Those Americans are the subject that Fresno State University historian Bradley W. Hart explores in his new book, Hitler’s American Friends: The Third Reich’s Supporters in the United States .

The Silver Shirts were just one organization that thought Nazism could translate to American politics. The German American Bund was the largest pro-Nazi organization, tallying about 30,000 members at one point. The group supported the Nazi regime and practiced its own version of American Nazism, including fielding paramilitary units armed with clubs and costuming its members in uniforms and swastika armbands. It was large enough to run several summer camps for American Nazi youth and even sent its best and brightest to Germany for indoctrination. In 1939, the organization held a 20,000-person rally at Madison Square Garden under a giant banner of George Washington flanked by swastikas, and roughed up a Jewish protestor who rushed the stage, manhandling him and ripping off his pants. Soon after, however, corruption scandals took down the Bund.

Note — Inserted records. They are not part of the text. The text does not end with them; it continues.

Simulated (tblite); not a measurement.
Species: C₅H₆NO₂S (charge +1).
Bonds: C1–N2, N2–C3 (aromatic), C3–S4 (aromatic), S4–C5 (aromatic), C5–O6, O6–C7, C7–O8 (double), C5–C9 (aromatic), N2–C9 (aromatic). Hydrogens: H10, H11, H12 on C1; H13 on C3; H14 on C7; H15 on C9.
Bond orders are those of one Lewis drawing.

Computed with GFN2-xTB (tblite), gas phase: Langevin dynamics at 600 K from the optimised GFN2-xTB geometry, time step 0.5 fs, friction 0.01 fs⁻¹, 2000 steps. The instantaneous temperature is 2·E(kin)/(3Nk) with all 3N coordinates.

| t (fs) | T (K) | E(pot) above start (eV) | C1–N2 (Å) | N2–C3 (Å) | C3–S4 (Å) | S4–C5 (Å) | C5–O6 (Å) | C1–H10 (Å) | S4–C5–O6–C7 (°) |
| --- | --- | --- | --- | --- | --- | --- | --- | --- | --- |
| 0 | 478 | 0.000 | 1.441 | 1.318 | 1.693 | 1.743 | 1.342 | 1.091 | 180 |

One of the most influential Nazi defenders didn’t start out as a champion of the Third Reich. When Father Charles Coughlin, a Canadian Catholic priest based in the Detroit suburb of Royal Oaks, began his local radio show in 1926, its focus was on religion and fighting the growing influence of the Ku Klux Klan. But over the course of the Great Depression, Coughlin grew more and more political—and popular, advocating economic and political schemes straight from Hitler’s playbook, including the boycott of Jewish businesses. He directly praised the Führer to millions of American listeners before church authorities shut him down. “There are few forces more powerful than religion, and [Coughlin and other right-wing preachers] used their authority to convert Americans to a prejudicial and hateful ideology,” Hart writes. “It is telling that the German government viewed these men as key propaganda assets in the United States and were reluctant to give them direct aid only because it might make them less effective in spreading pro-Nazi ideas.”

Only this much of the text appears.